In South Korea, world's biggest shipbuilder gets bond rescue by pension fund

Daewoo Shipbuilding & Marine Engineering shipyard in Geoje, South Korea, on March 23, 2017.
Daewoo Shipbuilding & Marine Engineering shipyard in Geoje, South Korea, on March 23, 2017.PHOTO: REUTERS

SEOUL (BLOOMBERG) - South Korea's National Pension Service agreed to a restructuring of bonds issued by Daewoo Shipbuilding & Marine Engineering, helping the world's largest shipbuilder tide over a financial crisis.

The decision comes after the shipbuilder, The Korea Development Bank and Export-Import Bank of Korea took steps to ensure repayment of the debts, the pension service said in a statement, without elaborating on the steps. Banks agreed to convert 80 per cent of loans to Daewoo Ship into shares and to extend maturity of the remainder, the Financial Services Commission said in a statement April 16. The decision means the shipbuilder, unprofitable in each of the past four years, will likely get more time to make payments on bonds that are due this month. NPS is the biggest holder of the debt.

A decision on the financial restructuring of Daewoo was the biggest test for South Korea's lenders after Korea Development Bank, the shipbuilder's majority shareholder, allowed Hanjin Shipping to collapse last year after refusing to support its debt restructuring plan. KDB was in favor of restructuring the loans, saying Daewoo doesn't have the cash to pay.

Hanjin's demise stranded about a hundred container ships around the world and roiled the global supply chain, putting some 11,000 jobs at risk. A Daewoo shutdown could be much worse, jeopardizing up to 50,000 jobs and $34 billion of vessel orders from companies including AP Moller-Maersk and Statoil.

KDB and the Export-Import Bank of Korea said last month they would provide 2.9 trillion won (S$3.56 billion) in additional loans and swap about 1.6 trillion won of debt for equity if other creditors and bondholders agree to convert up to 80 percent of their debt and extend maturities for remaining loans by as much as five years.

Daewoo plans to meet bondholders on April 17 and 18, according to regulatory filings. Failure to win final approval means the shipbuilder will be subject to mandatory court receivership and debt restructuring from around April 21, said Joung Young-suk, KDB's head of corporate restructuring.

"As the normalization of Daewoo Shipbuilding should not be delayed any longer and cannot be delayed, KDB will put all of its efforts to get an approval from the creditors' meeting as well as persuading investors," the lender said in a statement last week.

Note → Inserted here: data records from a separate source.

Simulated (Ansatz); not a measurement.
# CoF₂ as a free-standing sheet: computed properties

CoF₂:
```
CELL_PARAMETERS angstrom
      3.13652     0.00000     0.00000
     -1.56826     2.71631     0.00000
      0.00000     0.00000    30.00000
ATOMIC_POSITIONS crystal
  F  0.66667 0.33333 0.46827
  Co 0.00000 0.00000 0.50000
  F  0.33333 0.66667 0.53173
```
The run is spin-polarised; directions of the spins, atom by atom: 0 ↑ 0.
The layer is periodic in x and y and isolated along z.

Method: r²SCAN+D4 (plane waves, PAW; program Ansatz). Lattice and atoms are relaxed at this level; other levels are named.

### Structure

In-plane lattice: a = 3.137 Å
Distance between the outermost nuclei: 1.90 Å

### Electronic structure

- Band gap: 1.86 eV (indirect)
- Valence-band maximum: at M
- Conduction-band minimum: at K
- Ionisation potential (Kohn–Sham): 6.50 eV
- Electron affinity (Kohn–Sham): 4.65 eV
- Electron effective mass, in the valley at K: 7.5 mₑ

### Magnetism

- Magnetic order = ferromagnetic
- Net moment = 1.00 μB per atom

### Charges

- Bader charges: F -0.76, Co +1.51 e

Daewoo said it had 14.4 trillion won of debt and 224.3 billion won in cash and equivalents as of December. It needs to repay the NPS about 200 billion won, or 45 per cent of bonds maturing in April, according to two people familiar with the matter. In total, the company owes NPS 390 billion won through 2019, the people said, asking not to be identified as the information isn't public. Daewoo's debt-to-equity ratio was 2,732 per cent at the end of last year, KDB said in March.

Daewoo posted its fourth consecutive loss in 2016 as weak oil prices reduced demand for oil tankers and rigs and a surfeit of other vessels curbed demand for new ships. The shipyard could face a cash shortage over the next two years of up to 5.1 trillion won in the current environment, KDB and Export-Import Bank said in a statement last month.

The trouble at South Korea's biggest shipbuilder adds to woes in a country convulsed with political and corporate turmoil that has lasted for more than a year.

Last month, South Korea's former President Park Geun-hye was arrested after a court ordered her detention barely three weeks after she was ousted for alleged corruption.